Jean-François Revel

Review of “Le Regain démocratique”

Critique du Regain démocratique, paru dans le Times Literary Supplement le 28 août 1992, par Henri Astier.

Half-a-dozen essays written in the 1970s and 1980s established Jean-François Revel, a philosopher/journalist with a zest for anti-Gaullist pamphleteering, as France’s leading anti-communist intellectual. In best-sellers with dire titles like The Totalitarian Temptation or How Democracies Perish, Revel noted that capitalist democracy, which carried with it an unprecedented degree of wealth and freedom, was widely seen as repressive, while communism, a demonstrably failed system, was considered even by Westerners as progressive. He concluded that the West was hopeless at exploiting its own strengths, and often more bent on rushing to its enemy’s rescue than on self-preservation. In the end, he speculated, the law of political evolution might be the survival of the least fit. Now that the Soviet empire has collapsed and capitalism is acclaimed from Managua to Ulan Bator, Revel’s ideas look even more unfashionable and irrelevant than they did a decade ago. In Le Regain Démocratique, he proves that they are as thought-provoking as ever.

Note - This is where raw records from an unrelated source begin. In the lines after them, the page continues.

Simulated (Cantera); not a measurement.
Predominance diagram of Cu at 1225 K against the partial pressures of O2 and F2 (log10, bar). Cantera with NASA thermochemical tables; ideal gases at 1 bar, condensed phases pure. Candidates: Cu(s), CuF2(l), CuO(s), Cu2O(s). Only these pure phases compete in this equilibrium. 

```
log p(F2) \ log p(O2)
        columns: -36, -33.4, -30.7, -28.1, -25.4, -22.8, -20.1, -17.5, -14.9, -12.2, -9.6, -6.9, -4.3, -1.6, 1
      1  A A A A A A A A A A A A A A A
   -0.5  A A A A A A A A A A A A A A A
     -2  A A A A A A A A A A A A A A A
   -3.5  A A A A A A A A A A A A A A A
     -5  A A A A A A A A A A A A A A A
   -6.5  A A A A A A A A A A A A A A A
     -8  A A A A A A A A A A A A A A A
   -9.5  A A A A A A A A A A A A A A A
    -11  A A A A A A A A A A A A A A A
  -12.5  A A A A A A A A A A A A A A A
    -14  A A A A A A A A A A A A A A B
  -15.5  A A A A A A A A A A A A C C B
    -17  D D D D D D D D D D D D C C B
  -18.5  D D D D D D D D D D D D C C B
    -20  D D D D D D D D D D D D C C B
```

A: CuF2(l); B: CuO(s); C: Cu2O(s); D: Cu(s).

The first half of the book deals with the end of the “cold war”. Revel stresses that he never argued democracies were doomed — there is a big difference between warning and predicting. In his previous books he merely described what might happen if democracies kept looking the other way while the Soviets pursued aggressive policies. As it happened, the Soviet ran out of ammunition. The victory of the West, Revel says, had little to do with a principled determination to stand up for its own interest and ideals.

Indeed, he points out that between 1985 and 90, democracies were at their appeasing best. In June 1990, for example, as the Soviet Union was about to collapse and the West had never looked so strong, Mikhail Gorbachev negotiated in Washington from a position of strength to obtain financial and political support from Westerners, who ignored the desperate appeals of independence-seeking Balts. The prevailing idea at the time was: “We must help Gorbachev in order to encourage reform.” The lessons of détente — that to reform communism you must start by ditching it and that aid only delays the process — had not been learnt. The West, Revel concludes, “never believed in its own superiority” and “was rescued almost against its will, not because it defended itself but because the forces which sought to destroy it unexpectedly disintegrated.”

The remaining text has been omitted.